Heading back out to Alameda's Victorian-lined avenues in search of more old iron, I figured it would be best to find something from Detroit after yesterday's Swedish steel...
Let's not even think about the late-70s Fairmont-based Futura. That car was clearly driving to a future of malaise and diminished expectations, on a road paved with shattered dreams and broken whiskey bottles. Not like the real Futura, the one based on the Falcon. Look at it!
Look at those taillights! Like the afterburners on a Mach 10 SuperJet blasting off to the Moon Base!
And the Futura emblem is just gorgeous, combining a proud bird of prey and a commie-killin' jet plane. Come on Ford, drag those old designers out of retirement!

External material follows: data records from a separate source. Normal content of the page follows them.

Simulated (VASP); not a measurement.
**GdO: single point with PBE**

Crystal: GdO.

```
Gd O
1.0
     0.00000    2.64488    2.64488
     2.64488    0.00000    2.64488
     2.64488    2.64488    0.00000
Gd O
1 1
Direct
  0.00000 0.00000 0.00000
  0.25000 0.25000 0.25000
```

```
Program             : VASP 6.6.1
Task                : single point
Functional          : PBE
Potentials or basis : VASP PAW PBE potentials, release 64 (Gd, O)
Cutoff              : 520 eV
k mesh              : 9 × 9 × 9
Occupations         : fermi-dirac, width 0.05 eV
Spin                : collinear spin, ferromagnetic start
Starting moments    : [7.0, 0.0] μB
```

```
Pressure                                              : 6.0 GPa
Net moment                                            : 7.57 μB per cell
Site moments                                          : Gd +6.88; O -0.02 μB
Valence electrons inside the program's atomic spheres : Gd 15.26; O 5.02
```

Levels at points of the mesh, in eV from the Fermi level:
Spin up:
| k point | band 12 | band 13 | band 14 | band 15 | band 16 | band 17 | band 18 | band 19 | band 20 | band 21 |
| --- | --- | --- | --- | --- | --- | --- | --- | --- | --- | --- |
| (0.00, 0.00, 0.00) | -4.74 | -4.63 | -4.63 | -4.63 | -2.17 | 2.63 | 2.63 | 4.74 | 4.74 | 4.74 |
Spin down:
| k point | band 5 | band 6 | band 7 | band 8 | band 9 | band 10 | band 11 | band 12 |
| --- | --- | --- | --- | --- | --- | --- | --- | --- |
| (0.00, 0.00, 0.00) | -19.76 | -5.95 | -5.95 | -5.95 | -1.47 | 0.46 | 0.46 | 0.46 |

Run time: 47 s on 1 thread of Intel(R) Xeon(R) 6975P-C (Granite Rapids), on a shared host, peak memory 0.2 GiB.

So what if it's fake? This hood scoop is space age! Ford? You got those old designers back on the team yet? Drag 'em out of retirement- it's an emergency!
Big chunky metal switches. Plastic that doesn't apologize for being plastic. Stamped sheet metal and glued-on vinyl. Detroit used to be able to make cheap look good.
All right, we admit the Falcon had perhaps the most godawful terrible suspension made by Detroit in the postwar era, and this particular car probably wheezes along with a 144- or 170-cube six (though wise buyers plunked down the extra bucks for the 260 V8 with four-speed). But, regardless of door-handle-scraping suspension or anemic powerplant, we love this car.
Because there's nothing wrong here that a centrifugally-supercharged 302 and a complete suspension upgrade wouldn't fix. Ooh, four-door Futura sleeper!